“The late-twentieth-century United States doesn’t make sense without the mall”

A new book looks more positively on the future of the American shopping mall:

Meet Me by the Fountain challenges the dominant narrative. Lange wants us to consider how in prematurely writing off the mall as dead, or in thinking of it as “a little bit embarrassing as the object of serious study, ” we neglect the important role these buildings have played in our lives. At their best, malls have always been more than just sites of conspicuous consumption and leisure, but places for communities to gather, to see and be seen, fulfilling a “basic human need.” Lange’s book reminds us that the mall has helped shape American society, and has evolved with our country since the 1950s. And she posits that there’s still a place for malls in our society, as long as they adapt to better serve their communities.

Malls grew alongside—and because of—the federally subsidized postwar expansion of the suburbs. “The late-twentieth-century United States doesn’t make sense without the mall,” Lange writes. If the American dream was owning a detached house for your nuclear family, the mall was where you bought the goods to fill your home and clothe your kids. Malls became the suburban equivalent of downtown shopping districts. But while malls, like their city counterparts, serve as public spaces, they are privately owned and policed, and any sense of community that one gets from spending time at them is always secondary to the primary pursuit of consumption…

And yet, despite these problems, Lange reminds us what the mall gave us in the past and explains why she sees in its form hope for a future of adaptive reuse, in which these spaces will “embrace their public role” rather than try to privately control who can use them and how. Lange argues that malls should be repurposed for walkable mixed-use developments that combine the residential, commercial, and public. The behemoth shells of anchor stores—the department stores that sat at the ends of corridors—could enclose food halls, entertainment-centered businesses like trampoline parks, or public libraries; parking lots could be repurposed for senior-housing units. These places would still be malls, but ones that are more experience-driven and less shopping-centric…
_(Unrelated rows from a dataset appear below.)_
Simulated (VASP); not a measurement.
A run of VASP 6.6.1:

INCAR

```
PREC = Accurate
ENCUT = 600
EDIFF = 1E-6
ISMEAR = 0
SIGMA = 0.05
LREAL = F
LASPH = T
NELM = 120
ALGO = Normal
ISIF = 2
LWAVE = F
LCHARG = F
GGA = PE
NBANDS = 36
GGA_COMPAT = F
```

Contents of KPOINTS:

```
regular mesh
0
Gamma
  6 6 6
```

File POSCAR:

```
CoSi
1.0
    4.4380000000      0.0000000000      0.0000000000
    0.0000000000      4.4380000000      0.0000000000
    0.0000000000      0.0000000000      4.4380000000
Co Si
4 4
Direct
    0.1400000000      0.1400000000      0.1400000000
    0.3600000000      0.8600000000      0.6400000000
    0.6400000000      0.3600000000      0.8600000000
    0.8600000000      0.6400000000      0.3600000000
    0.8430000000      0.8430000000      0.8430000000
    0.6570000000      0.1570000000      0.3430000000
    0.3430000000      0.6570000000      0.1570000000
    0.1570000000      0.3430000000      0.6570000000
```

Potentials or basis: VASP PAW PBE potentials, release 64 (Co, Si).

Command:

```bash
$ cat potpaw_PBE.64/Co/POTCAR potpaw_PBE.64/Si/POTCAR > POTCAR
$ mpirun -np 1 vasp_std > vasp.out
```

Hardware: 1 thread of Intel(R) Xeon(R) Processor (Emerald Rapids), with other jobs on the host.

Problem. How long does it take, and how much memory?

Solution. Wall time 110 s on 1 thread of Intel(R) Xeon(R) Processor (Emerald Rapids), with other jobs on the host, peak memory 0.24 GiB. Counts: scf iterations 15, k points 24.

This kind of ambivalence is all over Meet Me by the Fountain. Lange’s ultimate vision for reusing the space of malls might be one that largely repudiates a singular focus on commercialism, but she doesn’t discount shopping and what it can do for us. She argues that we “find freedom in shopping” for our “true selves,” and that malls have given us more than just self-expression. They are what Ray Bradbury, in a 1970 essay in West: The Los Angeles Times Magazine, called “Somewhere To Go”: a place that draws people together, that creates a de facto community.

Two features of this summary stand out:

  1. The shopping mall as it is known in the United States is part of suburbia. Even though malls can be found in major cities, they started in suburbs and are primarily found there.
  2. Related to #1, shopping malls emerged as places for community within a suburbia that prioritizes private single-family homes and has relatively few public spaces.

If this was a “chicken and the egg” question, the answer seems clear: suburbs came first and then shopping malls developed in that context. The shopping mall even co-opted the department store, the urban shopping emporium that emerged decades earlier in rapidly growing cities.

The enduring tension, described in this review, seems to be this: can malls ever truly become places for the whole community or are they primarily profit-centers where some enjoy shopping together and gathering around other shoppers? Or, to put it in other terms, can shopping malls ultimately serve people and not just markets?